I argue that, although it is less true in 5e, it is still the case. Especially because casters have the tremendous upside of versatility. And in my opinion, it will always be the case because of the fantasy of swords and magic that we have in our heads.
If by 'we' we mean 'people who have played D&D for a long time,' sure, I suppose so.
Dreams&Pixies said:
As long as d&d has such high-fantasy magic, the gap between fighters and wizards is unlikely to ever be bridged.
You say 'as long as,' but the gap's already been bridged. In 4e the Fighter & Wizard were reasonably balanced.

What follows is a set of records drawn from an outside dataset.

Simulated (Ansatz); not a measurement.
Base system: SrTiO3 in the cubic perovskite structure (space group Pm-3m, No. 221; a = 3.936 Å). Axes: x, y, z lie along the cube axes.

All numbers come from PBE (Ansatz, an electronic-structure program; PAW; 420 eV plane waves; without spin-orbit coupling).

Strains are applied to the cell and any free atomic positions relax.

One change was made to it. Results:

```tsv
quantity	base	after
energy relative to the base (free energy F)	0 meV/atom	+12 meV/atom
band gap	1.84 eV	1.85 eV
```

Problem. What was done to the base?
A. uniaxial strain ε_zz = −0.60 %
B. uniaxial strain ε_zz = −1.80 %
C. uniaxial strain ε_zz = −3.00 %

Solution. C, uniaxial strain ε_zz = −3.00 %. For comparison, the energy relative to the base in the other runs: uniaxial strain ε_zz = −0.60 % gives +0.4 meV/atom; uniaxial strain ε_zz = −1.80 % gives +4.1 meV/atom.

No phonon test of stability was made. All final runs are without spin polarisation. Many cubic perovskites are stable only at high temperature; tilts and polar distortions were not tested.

5e did not restore LFQW entirely. It restored part of the lavish spell progression to wizards while taking away virtually all limited-resource abilities from the Fighter, but it also scaled spells with slots rather than caster level. And, it also restored the 1e fighter's multiple attacks, problematic in their own way.
OTOH, 5e scales save DCs with character levels when 3.x scaled saves with slot level, and TSR era D&D didn't scale save DCs, at all.
The 5e fighter improves with level, basically, about every 5th level he gets an extra attack, that's the main thing. It's nothing to sneeze at, it's 'linear,' though any damage bonus he gets is essentially multiplied by the number of attacks. The wizard also scales his cantrips every 5 levels, and they start out, and stay, weaker in terms of DPR than extra attacks, and there's not a lot of bonuses available to add to them. There's more of a range of what cantrips can do than what weapons can do, but it's not huge, so on the at-will side there's this gap between the two. Spells fill in that gap.
At first, two 1st level spell slots do so, and it goes up from there. It takes the wizard's higher level slots to really step up and deliver excess damage to make up for the difference between cantrips & extra attack over a full 6-8 encounter day, so if the wizard only ever got 2 or 3 of his top slots, it'd probably just end there. But, of course, he keeps his lower level slots, which stop mattering so much for DPR purposes but still give him ever-growing added versatility. Then there's rituals.
Thus, the wizard stays Tier 1 as it was in 3.5, while the fighter, as a competent DPR specialist rises to Tier 4 - or even with judicious use of backgrounds & feats to expand out-of-combat competence, arguably Tier 3 (purists might point out that 'builds' aren't supposed to factor into Tier).